Now, we must pause here, because what happens next is what *TRULY* matters. Even though we all make mistakes, and often those mistakes are unintentionally hurtful, we rarely take steps to accept responsibility and reverse harm.

First, keep in mind: It is not the role of people (C-M) to educate the rest of the alphabet. Additionally, the pain and suffering of people (C-M) is not a “learning experience” for the rest of the alphabet either. Furthermore, people (C-M) are under no obligation to share their experiences with the rest of the alphabet, ever.

That said, I hypothesize that this is the best way to make your mistakes count for good, accept responsibility, and reverse harm:

  •  Person (A) must redirect people (N-S)’s concern and support away from her/himself. Person (A) should ask their supporters to stop worrying about person (A) and instead reach out to people (C-M) to let them know they are heard and supported (obviously, not the haters. Just ignore the haters, nothing you can do there). I am told this is called being a good ally.
  •  Person (A) should FOR REAL apologize. Publicly. Something like, “To all of those I’ve hurt, I am sincerely sorry. I see and understand my error. I was in the wrong.”
  •  Person (A) should acknowledge that he/she was not he one harmed and amplify those heartfelt, emotional voices of dissent and/or the educational voices of reason (e.g. retweet a few maybe?)
  •  Person (A) should call out people (T-Z) and tell them to stop being trolls.

In conclusion: Since person (A) made the mistake, she/he has to be the one to right the wrong (as much as is possible). But if you’re in group (N-S), you’re not off the hook, either. I understand the instinct to support a friend. I do. I HAVE THAT INSTINCT!!! But when a friend makes a mistake that is harmful to a group of people, expressing concern (publicly) for that friend shows the world you care more about person (A)’s discomfort than you do for people (C-M)’s pain.

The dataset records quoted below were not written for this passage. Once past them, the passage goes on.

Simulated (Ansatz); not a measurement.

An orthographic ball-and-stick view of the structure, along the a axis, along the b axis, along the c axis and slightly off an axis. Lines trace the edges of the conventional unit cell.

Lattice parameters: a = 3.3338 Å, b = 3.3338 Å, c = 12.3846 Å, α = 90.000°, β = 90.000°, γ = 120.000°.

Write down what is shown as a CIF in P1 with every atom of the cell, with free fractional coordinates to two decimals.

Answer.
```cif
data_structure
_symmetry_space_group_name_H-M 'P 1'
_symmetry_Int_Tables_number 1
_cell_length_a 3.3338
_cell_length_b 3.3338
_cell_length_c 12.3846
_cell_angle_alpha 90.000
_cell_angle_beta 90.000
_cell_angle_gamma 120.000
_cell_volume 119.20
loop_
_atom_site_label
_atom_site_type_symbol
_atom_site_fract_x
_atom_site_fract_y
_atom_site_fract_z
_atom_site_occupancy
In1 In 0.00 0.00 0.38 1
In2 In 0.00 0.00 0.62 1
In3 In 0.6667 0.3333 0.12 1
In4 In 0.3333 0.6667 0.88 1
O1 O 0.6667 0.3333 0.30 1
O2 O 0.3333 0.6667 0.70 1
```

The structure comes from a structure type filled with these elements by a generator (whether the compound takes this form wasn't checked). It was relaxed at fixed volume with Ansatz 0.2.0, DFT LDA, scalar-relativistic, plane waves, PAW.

That’s not cool. I’ve made this mistake, and was hugely grateful when person (B) pointed it out to me. (Person B is the voice of reason.)

Also, if you’re a hater in group (C-M), don’t be surprised when no one cares what you have to say. If all you do is hate and express outrage, most non-hater folks probably have you muted on social media. Personally, I think I must have over 500 haters muted on Twitter alone. This means the burden is higher on other people in the (C-M) group, which is just a damn shame. They’ve already been through enough. :-\

Last thing, if you’re in group (T-Z) WHAT THE HELL IS WRONG WITH YOU???? Don’t do this. Ever. And go seek help. Now.

Sorry if this is/was confusing, or made no sense to you. It’s just something I’ve been thinking about a lot recently and felt needed to be said. If any person (B) wishes to point out how I’m being out-of-touch, ignorant, or harmful with this post, I am seriously all ears and stand ready to apologize.